52 Years Later: Remembering Oberlin’s March Madness Moment
During March, college basketball grabs the attention of the entire American sports world. From the Division I NCAA tournament to smaller conference tournaments, this time of year seems to produce an unlikely number of dramatic games and underdog stories. Fifty-two years ago, Oberlin College men’s basketball team completed a March Madness Cinderella story of their own when they won the Ohio Athletic Conference tournament against all odds. The run was also marked by evolving racial dynamics on campus and the United States as a whole.
At the heart of the OAC championship team were two fourth-years, Al Wellington — who passed away in 2012— and Randy Miller, OC ’70. They detailed the historic run in their book Oberlin Fever, A Championship Spirit in Black and White. Wellington, who was Black and grew up in the small, housing segregated town of McDonald, Ohio, came from a very different background than Miller, who is white and raised by a minister in Rochester, New York. However, the two were placed as roommates during their first year at the College, and despite differences in their upbringings and personalities, formed a bond that would be key to the basketball team’s success four years later.
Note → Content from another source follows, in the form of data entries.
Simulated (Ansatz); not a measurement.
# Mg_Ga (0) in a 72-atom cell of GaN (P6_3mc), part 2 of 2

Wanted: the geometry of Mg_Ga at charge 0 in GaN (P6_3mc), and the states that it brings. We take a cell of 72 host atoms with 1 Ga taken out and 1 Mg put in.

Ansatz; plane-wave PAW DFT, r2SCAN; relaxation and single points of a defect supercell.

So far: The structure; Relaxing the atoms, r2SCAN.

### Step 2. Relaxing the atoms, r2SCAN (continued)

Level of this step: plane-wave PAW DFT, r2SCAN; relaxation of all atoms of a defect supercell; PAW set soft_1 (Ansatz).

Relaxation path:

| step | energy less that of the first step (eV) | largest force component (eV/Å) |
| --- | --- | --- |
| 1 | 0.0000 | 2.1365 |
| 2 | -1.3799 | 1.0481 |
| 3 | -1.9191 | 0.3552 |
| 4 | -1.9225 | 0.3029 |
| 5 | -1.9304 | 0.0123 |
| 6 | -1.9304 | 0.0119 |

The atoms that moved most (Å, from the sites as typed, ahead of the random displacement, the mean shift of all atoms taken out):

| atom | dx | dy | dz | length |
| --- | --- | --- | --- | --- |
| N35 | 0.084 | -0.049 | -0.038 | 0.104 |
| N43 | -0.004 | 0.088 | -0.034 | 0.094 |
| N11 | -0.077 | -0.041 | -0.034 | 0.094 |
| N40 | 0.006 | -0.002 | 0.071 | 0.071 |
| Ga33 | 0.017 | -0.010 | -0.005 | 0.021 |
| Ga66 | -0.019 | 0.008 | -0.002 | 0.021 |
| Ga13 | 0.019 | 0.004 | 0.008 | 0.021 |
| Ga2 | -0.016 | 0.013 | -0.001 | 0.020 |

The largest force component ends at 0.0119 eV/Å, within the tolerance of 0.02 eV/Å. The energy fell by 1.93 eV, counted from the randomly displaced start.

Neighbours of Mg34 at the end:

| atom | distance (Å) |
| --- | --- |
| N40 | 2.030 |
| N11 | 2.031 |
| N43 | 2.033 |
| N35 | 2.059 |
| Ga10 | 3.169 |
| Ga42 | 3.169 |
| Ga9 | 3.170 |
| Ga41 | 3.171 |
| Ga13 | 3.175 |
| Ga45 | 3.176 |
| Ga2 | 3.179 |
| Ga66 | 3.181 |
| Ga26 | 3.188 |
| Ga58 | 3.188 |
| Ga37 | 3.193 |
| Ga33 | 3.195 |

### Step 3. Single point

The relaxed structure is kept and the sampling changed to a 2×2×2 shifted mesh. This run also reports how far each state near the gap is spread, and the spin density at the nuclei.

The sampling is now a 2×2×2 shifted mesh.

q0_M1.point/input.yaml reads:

Wellington and Miller noted in their book that while Oberlin was a campus known for racial acceptance, Black and white students rarely associated outside of class. They also discussed how differing views on campus of how to address racial issues divided students. The authors expressed a belief that sports teams could serve not just as an opportunity to integrate but as a chance to encourage friendships between Black and white students.
In the college basketball world at the time, integration was reshaping the game. For example, in 1966, Texas Western College — now the University of Texas at El Paso — won the NCAA tournament the year they became the first team in collegiate basketball history to play an all- Black starting five. Within the OAC in 1970, the Oberlin men’s basketball team, with Wellington and Miller as co-captains, set a standard of integrated athletics in the conferences with 5 of their 12 players being Black. The other 13 teams had a total of 14 Black players between them.
Wellington believed the squad’s racial diversity brought a spark to the team’s play.
“What Black students and players brought to Oberlin was an entirely different experience related to sports, and basketball in particular,” Wellington wrote in Oberlin Fever.
Wellington also detailed how the representation of Black athletes drew interest from Black community members, who were often a part of packed crowds watching the team during their OAC championship season. He believed the support of fans gave the team a significant advantage.
Before the raucous Oberlin crowds of the 1970 season, the Yeomen secured a 12–6 record and were poised for success as the No. 2 seed in the seven-team Northern Division section of the OAC tournament. In the first two rounds of the tournament, Oberlin coasted to double-digit wins over the University of Mount Union and Heidelberg University, then known as Heidelberg College. They then beat The College of Wooster by nine to win the Northern Division title. This set up an OAC championship matchup against Wittenberg University, whom Oberlin had not
beaten in 18 years. Not only did Oberlin have a history of losing to them, but Wittenberg was also on a 16-game winning streak going into the championship that season.
It was estimated that around 1,500 Oberlin supporters showed up to the game at Baldwin Wallace University to cheer on the Yeomen, greatly outnumbering Wittenberg fans. In front of the fired-up crowd, Oberlin jumped to an early lead and held it the whole game despite Wittenberg cutting it close at times. Wellington and Miller played key roles in the victory, with Wellington leading scorers with 26 points and Miller leading the game in rebounds with nine.
The excitement over the win extended back to Oberlin where fans gathered at Tappan Square to continue the celebration. The festivities were well documented in a March 1970 edition of the Review.
“The win touched off perhaps the wildest athletic victory celebration in College history,” the Review reads. “A prolonged and insistent din of horns began to arise over usually placid Tappan Square shortly after the advance guard of returnees from B-W pulled into town, and it grew steadily into a tumultuous uproar.”
Unfortunately for Oberlin, the OAC tournament extended past the NCAA’s deadline for naming participants of the NCAA tournament, so it would be Capital University, the OAC regular season champion, that would play in the national tournament that year.
The greater significance of the championship team was documented by Wellington and Miller, who believe their win gave the Oberlin campus, which became politically and racially fractured during the late 1960s, something to unite over.